To a player, that just reads like the deck was kinda good, so it’s banned. Keep in mind that, for events we watched Yorion Jeskai Lukka dominate, it regularly exceeded 60% win rates. 

WotC is better off just leaving that number off the statement. It’s info that looks like it translates the same to players and developers, yet is really in two utterly different contexts. If you want to persuade the stats nerds, throw a standard deviation or something in there. Or normalized baseline win rates from last Standard. Something to give us a reference.

Also, just a quick reminder Fires was tested to let spells be cast for free on opponents’ turns, and then this version was tested and deemed okay. Nothing productive to say, just being reminded that the entire Throne of Eldraine development process went horribly awry.

Agent of Treachery

Agent of Treachery might surpass Rampaging Ferocidon on the list of ban head-scratchers.

Or maybe that’s not quite the analogy. Both Emrakul, the Promised End and Aetherworks Marvel ended up banned. Emrakul was miserable and overpowering when cast, and cheating in free spells is broken. At the time many people said Aetherworks Marvel would still be an issue after Emrakul’s banning, and guess what? They were right, with a brief Felidar Guardian aside. 

The Agent ban just violates both sides of this history. It isn’t Emrakul, but the other cards enabling it are pretty close to Marvel.

Why did you put Winota, Joiner of Forces and Lukka, Coppercoat Outcast into a single set if you didn’t intend for this play pattern with some card, if not Agent? Why was it assumed this was safe and fun?

And beyond that, why are both of these self-contained repeatable versions of a Polymorph effect?

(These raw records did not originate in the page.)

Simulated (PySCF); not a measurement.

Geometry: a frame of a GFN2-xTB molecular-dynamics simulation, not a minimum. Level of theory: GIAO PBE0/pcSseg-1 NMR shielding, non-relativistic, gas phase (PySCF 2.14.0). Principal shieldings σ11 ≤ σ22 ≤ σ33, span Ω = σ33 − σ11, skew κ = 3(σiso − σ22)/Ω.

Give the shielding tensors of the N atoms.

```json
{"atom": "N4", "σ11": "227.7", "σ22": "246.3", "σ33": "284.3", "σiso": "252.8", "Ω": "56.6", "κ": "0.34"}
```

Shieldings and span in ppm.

I do get that Agent was new ground for Confiscate effects, since enters-the-battlefield triggers are inherently more repeatable than spells or enchantments, but was it even causing any real issues prior to Yorion, Sky Nomad and Lukka, Coppercoat Outcast? Have you ever paid full retail on an Agent of Treachery and thought, “Wow, what a game breaking deal I’m getting”?

Is Agent of Treachery even the card people are abusing in larger card pools, or is it just the most convenient lever to pull in Standard among several sizable options?

Yet again, the problem remains in breaking the mana cost barrier for no discernible reason, resulting in exploits that take a single Gatherer search to assemble. 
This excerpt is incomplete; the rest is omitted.